On Thu, Apr 14 2022 at 10:24, Dave Hansen wrote:
> On 4/4/22 05:11, Thomas Gleixner wrote:
>> which is suboptimal. Prefetch works better when the access is linear. But
>> what's worse is that PKRU can be located in a different page which
>> obviously affects dTLB.
>
> The numbers don't lie, but I'm still surprised by this. Was this in a
> VM that isn't backed with large pages? task_struct.thread.fpu is
> kmem_cache_alloc()'d and is in the direct map, which should be 2M/1G
> pages almost all the time.

Hmm. Indeed, that's weird.

That was bare metal and I just checked that this was a production config
and not some weird debug muck which breaks large pages. I'll look deeper
into that.

Thanks,

tglx



2022-04-20 03:03:25

by Thomas Gleixner

[permalink] [raw]
Subject: Re: [patch 3/3] x86/fpu/xsave: Optimize XSAVEC/S when XGETBV1 is supported

On Tue, Apr 19 2022 at 15:43, Thomas Gleixner wrote:
> On Thu, Apr 14 2022 at 10:24, Dave Hansen wrote:
>> On 4/4/22 05:11, Thomas Gleixner wrote:
>>> which is suboptimal. Prefetch works better when the access is linear. But
>>> what's worse is that PKRU can be located in a different page which
>>> obviously affects dTLB.
>>
>> The numbers don't lie, but I'm still surprised by this. Was this in a
>> VM that isn't backed with large pages? task_struct.thread.fpu is
>> kmem_cache_alloc()'d and is in the direct map, which should be 2M/1G
>> pages almost all the time.
>
> Hmm. Indeed, that's weird.
>
> That was bare metal and I just checked that this was a production config
> and not some weird debug muck which breaks large pages. I'll look deeper
> into that.

I can't find any reasonable explanation. The pages are definitely large
pages, so yes the dTLB miss count does not make sense, but it's
consistently faster and it's always the dTLB miss count which makes the
big difference according to perf.

For enhanced fun, I ran the lot on a AMD Zen3 machine and with the same
test case (hackbench -l 10000) repeated 10 times by perf stat this is
consistently slower than the non optimized variant. There is at least an
explanation for that. A tight loop of 1 Mio xgetbv(1) invocations takes
9 Mio cycles on a SKL-X and 50 Mio cycles on a AMD Zen3.

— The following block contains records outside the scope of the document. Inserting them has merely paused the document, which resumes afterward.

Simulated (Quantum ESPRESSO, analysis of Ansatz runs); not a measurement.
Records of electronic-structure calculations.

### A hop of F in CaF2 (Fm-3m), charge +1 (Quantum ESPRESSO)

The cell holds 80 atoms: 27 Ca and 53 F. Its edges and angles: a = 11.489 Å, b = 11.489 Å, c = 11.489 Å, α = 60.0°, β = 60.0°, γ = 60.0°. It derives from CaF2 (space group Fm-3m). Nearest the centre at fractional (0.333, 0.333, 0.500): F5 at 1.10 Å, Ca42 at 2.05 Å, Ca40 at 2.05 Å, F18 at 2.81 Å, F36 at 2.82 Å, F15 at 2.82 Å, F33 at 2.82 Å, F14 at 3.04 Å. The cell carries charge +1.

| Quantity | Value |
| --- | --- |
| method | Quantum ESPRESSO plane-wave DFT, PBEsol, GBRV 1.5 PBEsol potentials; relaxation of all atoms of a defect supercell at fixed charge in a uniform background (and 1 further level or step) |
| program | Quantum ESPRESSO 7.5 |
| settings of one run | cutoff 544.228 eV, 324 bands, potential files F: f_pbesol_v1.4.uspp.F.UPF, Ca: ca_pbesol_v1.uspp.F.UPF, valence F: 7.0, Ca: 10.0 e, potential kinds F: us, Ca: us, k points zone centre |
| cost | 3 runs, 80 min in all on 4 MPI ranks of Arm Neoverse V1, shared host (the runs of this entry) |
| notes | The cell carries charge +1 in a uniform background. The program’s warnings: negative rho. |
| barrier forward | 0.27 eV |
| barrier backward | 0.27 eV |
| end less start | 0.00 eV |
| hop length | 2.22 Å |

XSAVE is wonderful, isn't it?

Thanks,

tglx

2022-04-22 17:16:38

by Tom Lendacky

[permalink] [raw]
Subject: Re: [patch 3/3] x86/fpu/xsave: Optimize XSAVEC/S when XGETBV1 is supported

On 4/19/22 16:22, Thomas Gleixner wrote:
> On Tue, Apr 19 2022 at 15:43, Thomas Gleixner wrote:
>> On Thu, Apr 14 2022 at 10:24, Dave Hansen wrote:
>>> On 4/4/22 05:11, Thomas Gleixner wrote:
>>>> which is suboptimal. Prefetch works better when the access is linear. But
>>>> what's worse is that PKRU can be located in a different page which
>>>> obviously affects dTLB.
>>>
>>> The numbers don't lie, but I'm still surprised by this. Was this in a
>>> VM that isn't backed with large pages? task_struct.thread.fpu is
>>> kmem_cache_alloc()'d and is in the direct map, which should be 2M/1G
>>> pages almost all the time.
>>
>> Hmm. Indeed, that's weird.
>>
>> That was bare metal and I just checked that this was a production config
>> and not some weird debug muck which breaks large pages. I'll look deeper
>> into that.
>
> I can't find any reasonable explanation. The pages are definitely large
> pages, so yes the dTLB miss count does not make sense, but it's
> consistently faster and it's always the dTLB miss count which makes the
> big difference according to perf.
>
> For enhanced fun, I ran the lot on a AMD Zen3 machine and with the same
> test case (hackbench -l 10000) repeated 10 times by perf stat this is
> consistently slower than the non optimized variant. There is at least an
> explanation for that. A tight loop of 1 Mio xgetbv(1) invocations takes
> 9 Mio cycles on a SKL-X and 50 Mio cycles on a AMD Zen3.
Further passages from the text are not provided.